If the text of this new play, created jointly by "desperate optimists" and the Dublin Youth Theatre, is representative of the concerns and behaviour of young Dubliners (and there is no reason to think that it is not), then these young people are leading a pretty bleak and baffling existence. But they are to the forefront of that growing fashion in contemporary theatre which concentrates on form and effects to the detriment of content and substance.
They assemble in a video and audio studio to enact six or seven vignettes of life, but there is no apparent connection between most of the video and any of the audio while the vignettes are enacted (presumably purposefully) without any dramatic intonations being applied to the words which are "read" from what might be video scripts on the long classroom-like desk at which they sit almost motionless and without emotion.
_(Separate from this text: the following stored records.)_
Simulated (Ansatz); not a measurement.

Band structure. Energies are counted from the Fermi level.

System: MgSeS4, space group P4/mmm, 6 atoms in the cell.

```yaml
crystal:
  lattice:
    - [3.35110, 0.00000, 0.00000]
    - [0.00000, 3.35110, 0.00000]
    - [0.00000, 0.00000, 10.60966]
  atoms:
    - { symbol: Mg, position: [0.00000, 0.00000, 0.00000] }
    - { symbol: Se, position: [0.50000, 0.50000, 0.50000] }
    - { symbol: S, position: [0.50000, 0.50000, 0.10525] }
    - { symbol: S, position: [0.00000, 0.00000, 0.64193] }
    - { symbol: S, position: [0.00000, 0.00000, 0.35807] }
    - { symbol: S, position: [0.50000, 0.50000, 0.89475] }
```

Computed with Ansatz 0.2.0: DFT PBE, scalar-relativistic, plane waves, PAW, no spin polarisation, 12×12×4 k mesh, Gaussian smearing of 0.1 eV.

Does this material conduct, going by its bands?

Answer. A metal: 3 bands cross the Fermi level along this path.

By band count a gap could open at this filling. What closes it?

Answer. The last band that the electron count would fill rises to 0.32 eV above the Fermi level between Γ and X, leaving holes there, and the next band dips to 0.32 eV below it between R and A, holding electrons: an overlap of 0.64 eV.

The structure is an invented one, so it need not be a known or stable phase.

It is the antithesis of the lively interactive and animated theatre of the kind which eager audiences have been accustomed to enjoy from the Dublin Youth Theatre. Here, it is as if they are mummified in their electronic technology and deadened by their imposed techniques of stilted and unprojected speech, even as they recount with remarkable dullness their various sexual encounters and complications. Some will find their language gratuitously offensive, although it sounds authentic in the context in which it offered.
The nine very committed performers are Glen Barry, Paul Butler, Patrick Bridgeman, Shane Carr, Mick Carroll, Fiona Carruthers, Aoife Moriarty and Kevin Sherwin and they have a small legion of collaborators on video and off stage. The performance lasts for 75 minutes without an interval. What they have attempted is admirable but, except for a brief enlivening dance number, disappointingly untheatrical.